By Sean Reilly
Jack Elsier had a distinct plan when he stepped into the batter’s box in the fifth inning of the 11U Mother’s Day Classic championship on Sunday afternoon at Diamond Nation.
After having already hit two very hard singles, his Diamond Baseball Academy Black 11U team was down by a run with runners on first and second.
“I wanted to hit a home run,” he said.
Elsier delivered with a ball sent over the fence in left-center field, a shot that put his team ahead for good in what became an 18-7 decision over Zoned RedHawks Elite in Flemington.
Elsier’s blast gave his team from King of Prussia, Pa., a 9-7 lead. The next batter, Chase Purcell also homered.
Elsier came up again in the sixth inning, also with two men on. He went deep again, this time to left field, as Diamond Baseball Academy pulled away to win its first tournament championship.
The team ended the weekend 4-1, with a 51-31 run differential.
Elsier was 4-for-4 in the final, with three runs and six RBI.
For the weekend, he was 9-for-12, with five runs, nine RBI and three home runs. He was named tournament MVP.
He wasn’t alone, however, in swinging a potent bat.
The team had 18 hits in the final, including five home runs and four doubles.

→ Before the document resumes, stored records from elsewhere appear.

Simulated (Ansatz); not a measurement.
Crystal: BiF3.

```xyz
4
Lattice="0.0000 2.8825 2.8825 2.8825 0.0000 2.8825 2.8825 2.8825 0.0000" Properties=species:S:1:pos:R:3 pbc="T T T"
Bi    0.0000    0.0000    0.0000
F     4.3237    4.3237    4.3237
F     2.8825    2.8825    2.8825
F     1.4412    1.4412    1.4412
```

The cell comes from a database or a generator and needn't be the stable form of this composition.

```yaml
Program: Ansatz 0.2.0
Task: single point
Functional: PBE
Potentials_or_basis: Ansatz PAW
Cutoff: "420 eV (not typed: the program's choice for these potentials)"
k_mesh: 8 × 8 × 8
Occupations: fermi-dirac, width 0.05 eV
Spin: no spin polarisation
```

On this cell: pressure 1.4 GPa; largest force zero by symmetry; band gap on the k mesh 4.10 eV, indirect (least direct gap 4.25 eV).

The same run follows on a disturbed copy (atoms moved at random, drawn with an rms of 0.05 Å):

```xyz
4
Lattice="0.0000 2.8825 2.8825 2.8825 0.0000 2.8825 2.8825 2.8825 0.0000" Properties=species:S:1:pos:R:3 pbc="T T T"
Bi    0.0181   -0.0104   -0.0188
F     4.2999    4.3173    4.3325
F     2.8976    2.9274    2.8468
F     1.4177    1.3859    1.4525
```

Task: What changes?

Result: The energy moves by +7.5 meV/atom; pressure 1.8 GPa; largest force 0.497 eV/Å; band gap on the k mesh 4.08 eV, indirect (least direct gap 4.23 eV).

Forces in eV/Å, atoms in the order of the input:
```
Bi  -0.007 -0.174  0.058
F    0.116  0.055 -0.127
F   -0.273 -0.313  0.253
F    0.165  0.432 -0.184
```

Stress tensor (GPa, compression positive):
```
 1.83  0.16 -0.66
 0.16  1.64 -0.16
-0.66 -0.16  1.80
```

Dylan Capizzi was 3-for-3 with a walk, hit two home runs and drove in four. He also scored four times.
Purcell was 4-for-4 with a double, home run, two runs and two RBI.
Jack Brodinski was 2-for-3, and Kyle Elliott 2-for-3 with a double and three RBI.
What made the surge so impressive was the way one player’s performance affected another’s.
The best example of that occurred in the go-ahead fifth. The first two batters were retired before leadoff man Dylan Ahn reached on a two-base error.
The Zoned RedHawks Elite were holding a 7-5 lead at the time, and made a very sensible decision to intentionally walk Capizzi, who hit solo home runs in his first two at-bats.
That created an opportunity for Mason Frank, who had been 0-for-2. He responded with an RBI single to center to get Diamond Baseball Academy within a run.
That hit, which put runners on first and second, made for an even bigger opportunity for Elsier, whose first at-bat was a lined single to center, and second at-bat was a single ripped to third base.
He sent the first pitch over the fence.
“I got a fastball down the middle,” he said. “It was probably the best feeling of my life.”
“We’re aggressive when we’re up,” Elsier said. “That’s how we do it. We have good at-bats, hit it into gaps, and we hit it hard.”
After taking the 10-7 lead into its sixth and final at bat, Diamond Baseball pulled away with an eight-run inning.
Elliott doubled in the first two runs, Ahn drew a bases-loaded walk and Capizzi followed with a two-run hit for a 15-7 lead.
Elsier came up again with two on and two out, and hit his second three-run homer, this time on a 1-2 count.
“We pick each other up,” he said. “This feels great. This is the first tournament we’ve won in the two years we’ve been together. We also came here last year and lost in the semifinals.”
Zoned RedHawks Elite, which went 3-1 on the weekend, got a first-inning grand slam from Max Bussin. Henry Oldham extended the lead to 5-3 with a home run later in the inning.
Liam Buksar had an RBI groundout in the second inning to give the Somerset County team a 6-4 lead, and Brady Kostrowski contributed an RBI single for a 7-5 advantage in the fourth, before Diamond Baseball Academy mounted its comeback.